Floquet Ports for a Dielectric Grating
The files for this example can be found in the examples/dielectric_grating/ directory of the Palace source code.
This example demonstrates the use of Floquet port boundary conditions for computing diffraction efficiencies (S-parameters) of a 3D periodic dielectric grating. A TE-polarized plane wave is incident at 30° oblique incidence on a unit cell containing a dielectric bar, and the reflected and transmitted power in each diffraction order is computed over a frequency sweep.
The computational domain is a single unit cell of a doubly-periodic structure with periods $a = 4\text{ cm}$ in x and $b = 1\text{ cm}$ in y. The total domain height is $2L = 8\text{ cm}$ in z. A dielectric bar ($\varepsilon_r = 7$) of dimensions $2 \times 0.5 \times 0.5\text{ cm}$ is centered at the origin, surrounded by vacuum ($\varepsilon_r = 1$). Floquet port boundaries are placed at $z = \pm 4\text{ cm}$ and periodic boundary conditions with a Bloch phase shift are applied on the x and y faces. The Floquet wave vector $\bm{k}_F = (0, 1.0479, 0)\text{ cm}^{-1}$ at the reference frequency of $10\text{ GHz}$ corresponds to 30° oblique incidence, and scales linearly with frequency to maintain a constant incidence angle across the sweep.
The unit cell geometry is shown below. The translucent blue volume is vacuum ($\varepsilon_r = 1$), and the orange volume is the dielectric bar ($\varepsilon_r = 7$).
The domain is discretized with a structured hexahedral mesh generated by mesh/mesh.jl using Gmsh. A second-order finite element approximation ($p = 2$) is used for the solution. Two configuration files are provided:
dielectric_grating_uniform.json: Uniform sweep from 2 to 12 GHz with $\Delta f = 2.0\text{ GHz}$ (6 frequency points).dielectric_grating_adaptive.json: Adaptive fast frequency sweep from 2 to 12 GHz with initial step $\Delta f = 0.05\text{ GHz}$ and tolerance $10^{-3}$.

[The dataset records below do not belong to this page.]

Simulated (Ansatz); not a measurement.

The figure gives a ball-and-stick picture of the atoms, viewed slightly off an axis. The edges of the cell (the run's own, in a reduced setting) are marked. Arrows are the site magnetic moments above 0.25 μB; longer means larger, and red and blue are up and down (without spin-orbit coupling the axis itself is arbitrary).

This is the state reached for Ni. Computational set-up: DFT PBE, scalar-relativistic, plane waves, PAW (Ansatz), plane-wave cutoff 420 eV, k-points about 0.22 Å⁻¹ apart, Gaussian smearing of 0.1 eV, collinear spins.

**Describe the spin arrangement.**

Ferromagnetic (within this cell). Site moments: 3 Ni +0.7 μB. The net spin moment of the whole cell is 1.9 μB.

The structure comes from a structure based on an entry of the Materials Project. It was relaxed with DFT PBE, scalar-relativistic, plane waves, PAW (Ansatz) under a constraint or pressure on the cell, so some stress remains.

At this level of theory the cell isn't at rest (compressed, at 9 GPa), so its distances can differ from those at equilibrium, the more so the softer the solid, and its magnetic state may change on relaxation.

The S-parameter magnitudes from the uniform (markers) and adaptive (lines) sweeps are shown below:
The adaptive sweep captures the sharp spectral features with high fidelity while using only a modest number of frequency samples, and agrees well with the uniform sweep results.
Below the Rayleigh anomaly at 8.66 GHz (dashed line), only the specular (0,0)TE mode carries power — the grating behaves as a partially reflecting dielectric slab. Above 8.66 GHz, the first-order (±1,0) diffraction modes become propagating and appear as additional reflection and transmission channels. Near the Rayleigh anomaly, a sharp Fano resonance appears around 8.3 GHz: the incident wave couples to a leaky guided mode of the dielectric slab, producing a characteristic asymmetric lineshape with a sharp reflection peak and transmission dip.